USS Bracken (APA-64)
|Name:||USS Bracken (APA-64)|
|Namesake:||A county in northeastern Kentucky|
|Laid down:||13 March 1944|
|Launched:||10 June 1944|
|Sponsored by:||Mrs Benjamin M. LeFebre|
|Acquired:||3 October 1944|
|Commissioned:||4 October 1944|
|Decommissioned:||29 August 1946|
|Struck:||5 April 1948|
|Fate:||Scuttled off Kwajalein 10 March 1948 after use as a target in Operation Crossroads|
|Class and type:||Gilliam-class attack transport|
|Tonnage:||85,000 cu. ft., 2,600 t.|
|Displacement:||4,247 tons (lt), 7,080 t.(fl)|
|Length:||426 ft (130 m)|
|Beam:||58 ft (18 m)|
|Draft:||16 ft (4.9 m)|
|Propulsion:||Westinghouse turboelectric drive, 2 boilers, 2 propellers, Design shaft horsepower 6,000|
|Capacity:||47 Officers, 802 Enlisted|
|Crew:||27 Officers, 295 Enlisted|
|Armament:||1 x 5"/38 caliber dual-purpose gun mount, 4 x twin 40mm gun mounts, 10 x single 20mm gun mounts|
|Notes:||MCV Hull No. 1857, hull type S4-SE2-BD1|
Bracken was named after a county in Kentucky. She was launched 10 June 1944 by the Consolidated Steel Corporation at Wilmington, California, under a Maritime Commission contract; acquired from the Maritime Commission 3 October 1944, and commissioned 4 October 1944, Lieutenant Commander C. S. Lee USNR, in command.
World War II
Between 28 October 1944 and 31 March 1945 Bracken operated off the coast of southern California as a training ship for the crews of 22 subsequent ships of her class.
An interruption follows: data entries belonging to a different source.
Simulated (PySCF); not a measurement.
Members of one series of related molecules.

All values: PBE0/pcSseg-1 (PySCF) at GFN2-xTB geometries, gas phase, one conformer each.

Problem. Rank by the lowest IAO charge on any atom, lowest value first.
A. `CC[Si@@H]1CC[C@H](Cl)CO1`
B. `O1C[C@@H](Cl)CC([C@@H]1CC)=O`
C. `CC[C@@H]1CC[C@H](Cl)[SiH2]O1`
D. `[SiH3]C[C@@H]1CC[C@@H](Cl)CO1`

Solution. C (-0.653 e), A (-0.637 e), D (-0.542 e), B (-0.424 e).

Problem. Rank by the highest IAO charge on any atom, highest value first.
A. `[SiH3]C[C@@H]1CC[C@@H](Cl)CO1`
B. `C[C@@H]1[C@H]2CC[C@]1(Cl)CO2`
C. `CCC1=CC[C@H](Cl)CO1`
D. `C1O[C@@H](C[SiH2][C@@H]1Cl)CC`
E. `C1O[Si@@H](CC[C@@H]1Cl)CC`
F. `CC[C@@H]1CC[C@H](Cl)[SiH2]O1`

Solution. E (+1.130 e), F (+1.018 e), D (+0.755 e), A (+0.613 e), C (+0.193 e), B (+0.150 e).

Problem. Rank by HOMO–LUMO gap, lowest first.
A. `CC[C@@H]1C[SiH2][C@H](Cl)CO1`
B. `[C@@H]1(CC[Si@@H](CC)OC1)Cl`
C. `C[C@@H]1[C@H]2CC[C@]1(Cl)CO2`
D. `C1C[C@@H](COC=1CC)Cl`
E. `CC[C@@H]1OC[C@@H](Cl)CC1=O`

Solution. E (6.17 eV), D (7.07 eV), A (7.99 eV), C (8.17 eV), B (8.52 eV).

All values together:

During May 1945 Bracken took aboard passengers and cargo and proceeded to Pearl Harbor.
Departing Pearl Harbor she called at Midway, Hilo, Eniwetok, Ulithi, Okinawa, Saipan, Leyte, Samar, and Cebu taking aboard occupation troops for transportation to Yokohama, Japan, where she arrived 8 September 1945. Bracken then joined Operation Magic Carpet, which was tasked with transporting returning servicemen from the Far East to the United States.
Bracken remained on this duty until February 1946, when she commenced preparation as a target ship for Operation Crossroads, the atomic bomb tests at Bikini Atoll. She survived the atomic test and was maintained for radiological and structural studies until 10 March 1948 when she was towed to the open sea off Kwajalein and sunk.